The Expeditionary Intelligence Group : The Expeditionary Intelligence Group Instagram page is a project delivering flash news utilizing open-source intelligence combined with human asset contributions and geographic intelligence to provide the general public with objective bias-free global news that tells the whole story based on the facts and on-the-ground insights they feel are missing from a lot of mainstream news reporting.
The Defense Bulletin: Defense Bulletin is run by John M Larrier. As a civilian, I’ve closely followed strategic developments for close to a decade, but “launched” the Bulletin during the pullout in Afghanistan due to the extreme nature of the misinformation I saw my peers as well as others reading into. The lacuna that the general populace has about these now very prevalent subjects is the stated goal for Defense Bulletin
Robert “Bobby” Acuña is a graduate of Texas A&M University – Corpus Christi with both a BBA in Economics and a BA in Political Science. He was originally born in Subic Bay, Philippines but lived much of his life in Corpus Christi, Texas. He currently resides in Houston, Texas. Growing up in a military family, Robert developed a passion for politics as well as studying war history. Some of his earliest memories were watching World War II documentaries with his grandfather. This led him to his educational path in university. One of his favorite aspects of his collegiate career was political research. His most recent work was with The Modern Insurgent. He believes Bulletin On The Borderlands will help to fulfill that urge to understand and stay consistently aware of the geopolitical issues around the world. Outside of his interest in global affairs, Robert is an avid Brazilian Jiu Jitsu practitioner and rugby player.
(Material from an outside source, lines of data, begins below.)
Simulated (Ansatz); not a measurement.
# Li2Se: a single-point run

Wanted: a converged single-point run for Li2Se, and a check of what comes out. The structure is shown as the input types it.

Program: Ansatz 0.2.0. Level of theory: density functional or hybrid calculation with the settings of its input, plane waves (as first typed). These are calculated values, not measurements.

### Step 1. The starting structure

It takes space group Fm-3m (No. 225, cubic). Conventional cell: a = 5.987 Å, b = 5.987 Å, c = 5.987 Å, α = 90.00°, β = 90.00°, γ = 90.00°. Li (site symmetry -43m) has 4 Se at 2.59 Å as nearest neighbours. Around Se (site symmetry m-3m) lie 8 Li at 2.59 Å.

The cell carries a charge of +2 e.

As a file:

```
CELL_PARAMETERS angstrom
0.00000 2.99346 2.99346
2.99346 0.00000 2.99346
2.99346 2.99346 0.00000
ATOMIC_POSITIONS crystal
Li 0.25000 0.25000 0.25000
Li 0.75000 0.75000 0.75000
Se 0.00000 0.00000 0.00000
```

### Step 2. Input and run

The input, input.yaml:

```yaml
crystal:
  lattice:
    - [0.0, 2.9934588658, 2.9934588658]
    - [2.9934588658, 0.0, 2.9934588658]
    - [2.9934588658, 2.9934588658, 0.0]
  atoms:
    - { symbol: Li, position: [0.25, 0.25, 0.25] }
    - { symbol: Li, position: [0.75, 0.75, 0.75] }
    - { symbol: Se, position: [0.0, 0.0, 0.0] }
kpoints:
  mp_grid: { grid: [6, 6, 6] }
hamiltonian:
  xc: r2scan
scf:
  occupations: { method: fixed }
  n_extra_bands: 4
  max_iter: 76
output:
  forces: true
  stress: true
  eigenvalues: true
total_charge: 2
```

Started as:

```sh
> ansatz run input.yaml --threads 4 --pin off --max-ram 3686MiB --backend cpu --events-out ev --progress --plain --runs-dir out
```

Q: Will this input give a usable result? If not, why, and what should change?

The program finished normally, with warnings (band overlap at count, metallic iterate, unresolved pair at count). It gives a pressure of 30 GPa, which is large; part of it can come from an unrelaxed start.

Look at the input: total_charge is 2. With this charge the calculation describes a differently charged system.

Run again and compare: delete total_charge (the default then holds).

Edwin Dudley Taylor: An Undergraduate at the School of Oriental and African Studies in London. Studying International Relations and History he has a precise focus on African and Middle Eastern affairs and politics. Additionally he has worked as an intelligence analyst for GreyDynamics and also as has a role as the Senior Editor at The Modern Insurgent.
Jillian Butler: A lifelong writer and San Diego native. She received her bachelor’s degree in English and History at the University of Ulster in Northern Ireland. Upon moving back to San Diego, she received her master’s in International Relations at the University of San Diego where she centered her research around jihadi terror. She is also a contributing writer for Pop Smoke Media, American Grit, The Modern Insurgent, and Lethal Minds Journal’s Bulletin from the Borderlands. In her free time, she can be found surfing, training jiu jitsu, or improving her craft of cooking the perfect ribeye.
Zach Busch: A writer and filmmaker based in New York. After graduating from Georgetown University with a BS in International Law & Politics, Zach spent four years working in strategic communications & public diplomacy, specializing in the Middle East, North Africa, and Western Asia. He has advised foreign governments and ghostwritten on behalf of ambassadors and world leaders. He is currently completing his MFA degree in Film Directing at NYU Tisch School of the Arts. Zach's thesis film, Sagittaria, a political succession drama set in an alternate timeline, shoots in September 2024.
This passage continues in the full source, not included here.